Santa Rally: seasonality versus liquidity

The market is entering the final week of the year on “thin ice”: many institutions are largely inactive, volumes are below normal, and moves can look bigger than they really are. Historically, the “Santa Rally” spans the last five trading days of December and the first two trading days of January, with the S&P 500 averaging roughly +1.3% over that stretch. In weeks like this, it’s especially risky to overread signals—technical levels are noisier, momentum can accelerate quickly, and it can break just as fast.

FOMC minutes: what exactly was “hawkish”

The key fundamental driver is the release of the December FOMC meeting minutes on Tuesday, December 30, at 2:00 p.m. ET. For markets, the value isn’t simply “did they cut or not,” but the details: how confident the Fed is that inflation is truly cooling, where policymakers see the risk of re-acceleration, and what conditions could justify slowing the pace of cuts in 2026. In low-liquidity holiday trading, any line interpreted as more restrictive can move yields and the dollar more than usual.

Tesla and robotaxis: a credibility check

Tesla is another focal point, with year-end attention on the robotaxi timeline tied to Austin. Reports have referenced Musk’s expectation that the service could operate without a human safety monitor in much of Austin by year-end. For the stock, this is close to a binary narrative: tangible progress—even if limited to a geofenced area with constraints—supports the autonomy premium; a lack of clear delivery shifts the focus back to timelines, regulatory hurdles, safety concerns, and monetization.
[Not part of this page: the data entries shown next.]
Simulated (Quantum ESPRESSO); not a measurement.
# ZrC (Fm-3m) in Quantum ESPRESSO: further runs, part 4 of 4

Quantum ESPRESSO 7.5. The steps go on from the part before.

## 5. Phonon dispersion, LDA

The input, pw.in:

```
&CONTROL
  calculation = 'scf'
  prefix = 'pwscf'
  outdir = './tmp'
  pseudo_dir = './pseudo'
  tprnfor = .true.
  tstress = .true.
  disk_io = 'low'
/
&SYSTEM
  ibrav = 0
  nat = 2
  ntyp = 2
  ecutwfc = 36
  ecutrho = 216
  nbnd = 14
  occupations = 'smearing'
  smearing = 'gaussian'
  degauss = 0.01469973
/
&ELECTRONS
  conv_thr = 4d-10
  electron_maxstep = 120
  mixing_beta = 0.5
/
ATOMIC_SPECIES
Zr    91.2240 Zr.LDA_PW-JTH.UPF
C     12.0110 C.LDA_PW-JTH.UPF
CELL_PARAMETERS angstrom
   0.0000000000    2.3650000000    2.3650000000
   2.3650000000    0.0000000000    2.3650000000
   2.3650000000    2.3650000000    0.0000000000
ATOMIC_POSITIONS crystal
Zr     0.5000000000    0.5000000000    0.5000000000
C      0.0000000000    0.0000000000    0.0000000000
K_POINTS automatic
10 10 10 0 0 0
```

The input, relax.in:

Year-end data: labor and manufacturing signals

The macro calendar is light, but what’s on it matters. Markets will trade between anticipation of the Fed minutes and the first real read of 2026. US markets are closed on New Year’s Day (Thursday, January 1), and on Friday (January 2) the ISM Manufacturing PMI provides the first “temperature check” on the industrial cycle in the new year. If the new orders and employment components surprise, positioning into early January could adjust quickly.